Introduction
In the previous part we identified the resistor as one possible component of an electrical circuit. In this section we look at how resistors can be combined in series within a circuit, this is relevant to the analysis of current flow through electrolyte solution as the medium can be considered as have a specific resitivity.
Identifying and Analysing Series Circuits
A series circuit provides only one route for the current to flow between two points in a circuit, consequently the current flowing through each individual resistor is the same. The diagram below shows three resistors in series between the points A and B.

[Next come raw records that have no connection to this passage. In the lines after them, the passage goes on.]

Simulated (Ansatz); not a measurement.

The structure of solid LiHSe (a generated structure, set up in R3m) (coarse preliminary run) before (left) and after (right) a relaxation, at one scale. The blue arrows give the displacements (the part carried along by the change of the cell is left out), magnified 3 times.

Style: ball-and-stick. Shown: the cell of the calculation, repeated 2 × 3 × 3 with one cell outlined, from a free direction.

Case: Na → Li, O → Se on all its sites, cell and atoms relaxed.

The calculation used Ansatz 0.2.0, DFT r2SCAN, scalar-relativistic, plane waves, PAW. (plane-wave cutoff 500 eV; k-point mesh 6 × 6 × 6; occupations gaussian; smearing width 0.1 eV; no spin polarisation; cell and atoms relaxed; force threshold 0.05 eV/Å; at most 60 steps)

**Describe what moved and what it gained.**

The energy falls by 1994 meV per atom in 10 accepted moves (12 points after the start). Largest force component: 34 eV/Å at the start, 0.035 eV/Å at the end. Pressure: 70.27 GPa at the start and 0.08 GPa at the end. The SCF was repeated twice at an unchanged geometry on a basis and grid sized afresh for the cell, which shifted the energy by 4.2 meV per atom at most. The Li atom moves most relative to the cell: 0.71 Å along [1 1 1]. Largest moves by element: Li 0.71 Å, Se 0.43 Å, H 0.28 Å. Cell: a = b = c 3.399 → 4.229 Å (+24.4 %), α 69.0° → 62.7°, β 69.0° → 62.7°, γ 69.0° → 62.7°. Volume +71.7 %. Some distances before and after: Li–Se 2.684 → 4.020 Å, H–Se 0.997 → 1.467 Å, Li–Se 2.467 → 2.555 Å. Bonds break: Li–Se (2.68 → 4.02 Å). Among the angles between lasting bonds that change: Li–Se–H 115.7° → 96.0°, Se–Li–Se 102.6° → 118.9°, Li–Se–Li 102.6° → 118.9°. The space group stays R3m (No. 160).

When resistors are connected in series the total circuit resistance RT can be calculated by summing the individual resistances i.e.
RT = R1 + R2 + R3 |
Using this information we can calculate the total resistance of the circuit below, along with the current flowing and the potential dropped across each individual resistor
the total resistance is
RT = 65 + 84 + 73 + 10 = 232 Ω |
to evaluate the current flowing we use Ohm's law which tells us we must divide the applied voltage (25 V) by the total circuit resistance
i = V/ RT = 25/232 = 107.76 mA (0.10776 A) |
Having calculated the current flowing it is now possible to work out the potential dropped over each resistor. We again use Ohm's law, recalling that for a series circuit the current through each resistor is the same, so for the 65 Ω resistor the voltage dropped is
0.10776 x 65 = 7.004 V |
similarly for the other resistors we get
0.10776 x 84 = 9.051 V |
0.10776 x 73 = 7.867 V |
0.10776 x 10 = 1.078 V |
This result leads to another concept first noted by Kirchhoff for series circuits or loops. By summing the voltage drops over each resistor we end up with the source voltage. Kirchhoff stated this result as follows: the sum of all the voltages around a single closed loop in a circuit is equal to the total source voltage in that loop We have now introduced the main concepts required to examine the current, resistance and voltage properties of circuits which contain resistors in series. In the next section we will examine the analogous behaviour of parallel circuits.